In flaky pastry, the fat should not be cut in as thoroughly. In fact, when you gather flaky pastry dough into a ball, there should be separate pieces of fat still visible. Those pieces of fat melt during baking, creating layers. (The same thing happens in puff pastry as well.)
This complicated little three-way romance plays out in other ways as well. For example, warm fat smears rather than stays in distinct chunks. That's why you get the constant admonition to keep all of your ingredients as cold as possible.
There are plenty of other issues involving fat, too. The most important may be how much is used. I analyzed several dozen recipes for flaky pie pastry and found an amazing range of ratios of flour to fat--from 3 1/2-to-1 to 2-to-1. That works out to from 4 1/2 to 8 tablespoons of fat for 1 cup of flour.
The richest crust (the 2-to-1) was very buttery, very light and shatteringly fragile. The leanest was almost a demi-puff pastry, with very clearly separated sheets of very crisp, almost tough, crust. I settled on a ratio of about 2 1/2-to-1, which is somewhat richer than normal (most crusts tend to be about 3-to-1). It seemed to best combine flakiness and tenderness (to say nothing of being buttery). And it still rolled out easily.
The type of fat makes a difference, too. Butter, of course, has great flavor. But shortening is the fat of choice for many home cooks because they say it gives a flakier crust. That was not my experience.
When I made a crust with pure shortening, it was tough and had a very unpleasant cottony aftertaste. It was less flaky and more short than the all-butter pastry, though it was not as fragile after baking. I also made crusts with various mixtures of butter and shortening. To my taste, the best compromise was about 3 parts butter and 1 part shortening. It was richly flavored and had a good puff without being so fragile after baking that it fell apart.
I also tried the much-vaunted all-lard crust and found it lacking. These days, unless you are willing to render your own lard, forget it. Commercial lard has an unpleasant chemical flavor that lingers in baked goods.

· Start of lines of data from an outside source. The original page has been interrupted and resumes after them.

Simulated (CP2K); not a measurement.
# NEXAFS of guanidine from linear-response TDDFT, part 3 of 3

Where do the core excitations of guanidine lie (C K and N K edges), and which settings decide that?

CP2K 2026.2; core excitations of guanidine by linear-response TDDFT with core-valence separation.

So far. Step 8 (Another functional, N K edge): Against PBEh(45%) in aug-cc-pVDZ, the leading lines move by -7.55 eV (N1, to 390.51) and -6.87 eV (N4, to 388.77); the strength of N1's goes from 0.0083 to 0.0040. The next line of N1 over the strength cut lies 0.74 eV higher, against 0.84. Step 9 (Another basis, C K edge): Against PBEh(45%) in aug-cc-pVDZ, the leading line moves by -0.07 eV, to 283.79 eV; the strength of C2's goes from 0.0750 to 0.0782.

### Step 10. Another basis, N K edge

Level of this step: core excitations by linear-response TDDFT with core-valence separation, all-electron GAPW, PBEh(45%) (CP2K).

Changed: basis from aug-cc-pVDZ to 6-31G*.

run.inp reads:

Different flours are available, too--bread flour is much higher in gluten than all-purpose, and cake flour is much lower. A crust made with all bread flour is unpleasantly tough, even hard (though it is undeniably flaky). An all-cake flour crust is crumbly to the point of being sandy. I tried several combinations of bread and cake but couldn't find one that worked as well as regular old all-purpose.